This post announces the public unveiling of leveldb based backend for graphite.
A natural outcome of liking any tool is that its usage increases to the point wherein one pushed the limits so much that it seems like an overuse. For InMobi, this started out with increasing the number of metrics that each of our core ad-servers would publish. This number was a little shy of hitting the one thousand mark.
The other thing that we started testing was to capture some of the business related metrics using the same path. This is a rather unorthodox way of doing things in the age of big data. What was however appealing was the simplicity of the workflow; instrument the code in the right places with the yammer metrics library and then start seeing aggregated data right after the next release. This is where the “abuse” of graphite began. We started to pump close to a million data points per minute on a single carbon server and it would just trip over with no signs of recovery.
Things start to go foul
While it was obvious that the evidence of being able to push the carbon daemon to such an extent is almost unheard of, it seemed doable based on first principles given our server’s configuration
. The counterargument of it being ridiculous also seemed to be valid given carbon’s default configuration:
MAX_UPDATES_PER_SECOND = 500
MAX_CREATES_PER_MINUTE = 50
Whatever may be the historical reason, this seems woefully under calibrated. The first port of call was to bump up these numbers to observe the effect. It turns out that these numbers aren’t way off the reasonable limits. A little bit of hasty digging around revealed that there is a new experimental storage engine known as ceres that could be used in lieu of the standard whisper engine. This however required us to switch to a seemingly abandoned branch of the carbon know as megacarbon. That did not deter us and we did go ahead. The good part of switching to ceres is that the create time for new metrics did drop. However, it brought in its own set of problems.
Both whisper & ceres have a basic design induced limitation on the number of metrics that could be handled by a single server. Whisper would create a file for every metric and ceres creates a directory with multiple files for a given metric. A baffling problem that this results to begin with is that we ran out of disk space even when a dedicated 1TB drive. It turned out that we were exhausting the metadata space and not the actual space on the filesystem. Most linux file systems have a fixed number of inodes allocated for each partition. This is preset at the time of formatting and cannot be increased; however a value larger than the default can be chosen. A quick way to check this would be to use the good old “df” command but with the “-i” option. This shows inode usage as opposed to actual storage space usage. So we would run out of close to 2 million inodes when consuming less than a GB of data space. This was exceptionally worrying until we troubleshooted it for 2 reasons:
Root cause analysis
While we did address the above two concerns thus saving the server when carbon would misbehave, we still had not solved the actual problem. The real issue that struck us when going through this was something that I had encountered in my PHP days when fighting the notorious require_once induced APC slowdown. The carbon code had absolutely no persistent open file handles to the storage layer. So, if you are trying to store even a hundred thousand metrics per minute, it means making the following vfs calls in sequence: stat, open, read, seek, write, close. To make things worse, a lot of metric names tend to be hierarchical with as many as 8 components in its name. That would make the stat() call work even harder. The frequency at which this happens is so high that both the d-entry cache and also the file cache of the OS gets completely thrashed as we go through a single minute of the write cycle.
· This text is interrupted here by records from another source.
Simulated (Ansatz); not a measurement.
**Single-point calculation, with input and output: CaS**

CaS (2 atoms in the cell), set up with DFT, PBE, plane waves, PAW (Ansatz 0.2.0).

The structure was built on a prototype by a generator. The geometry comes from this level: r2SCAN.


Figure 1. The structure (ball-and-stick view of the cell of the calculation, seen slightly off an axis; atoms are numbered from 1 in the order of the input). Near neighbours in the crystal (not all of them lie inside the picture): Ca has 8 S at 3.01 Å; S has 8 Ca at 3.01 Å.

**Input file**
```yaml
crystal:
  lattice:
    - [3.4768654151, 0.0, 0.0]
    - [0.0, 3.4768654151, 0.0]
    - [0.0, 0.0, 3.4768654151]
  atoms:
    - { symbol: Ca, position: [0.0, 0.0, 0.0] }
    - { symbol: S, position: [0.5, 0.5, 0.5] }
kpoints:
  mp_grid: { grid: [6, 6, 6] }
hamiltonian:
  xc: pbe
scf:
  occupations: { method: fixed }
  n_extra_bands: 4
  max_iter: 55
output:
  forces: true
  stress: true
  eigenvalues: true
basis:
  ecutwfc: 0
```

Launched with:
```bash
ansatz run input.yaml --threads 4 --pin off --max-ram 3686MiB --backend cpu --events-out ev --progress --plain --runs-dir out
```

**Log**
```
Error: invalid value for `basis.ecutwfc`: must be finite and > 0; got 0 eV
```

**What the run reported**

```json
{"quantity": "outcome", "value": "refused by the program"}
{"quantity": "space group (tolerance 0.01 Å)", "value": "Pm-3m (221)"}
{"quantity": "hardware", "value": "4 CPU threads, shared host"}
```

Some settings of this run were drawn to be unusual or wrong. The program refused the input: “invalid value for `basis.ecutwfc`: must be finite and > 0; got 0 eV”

The experimentation begins
At this point, it was obvious that the acceptable solution had to be one wherein the amount of superfluous filesystem operations per write is reduced drastically. Given that whisper itself traces it origins from RRD which is nothing but a ring buffer, the natural choice was to explore solutions that would let us express this idea natively. Redis pops to mind given that it a great data-structure storage layer but its inability to use persistent storage meant that we could not use for our scale. The next choice was arrays in PostgreSQL. While programming against it turned out to be easy and it did avoid some of the issues that whisper & ceres had, it brought in its own set of evils. PostgreSQL never updates a row in-place even if the datatype is fixed width. This had the horrendous side-effect of copying over an entire row i.e. the entire ring buffer for a given metric as each new data point was inserted. So if you had planned for retention of say a thousand points per metric, then insertion of new point would actually end up taking 1000x the space that you thought would be needed! Of course, the theory goes that VACUUM would eventually release the older copies but that wasn’t happening fast enough but more importantly, the additional write volumes was reducing the disk throughput.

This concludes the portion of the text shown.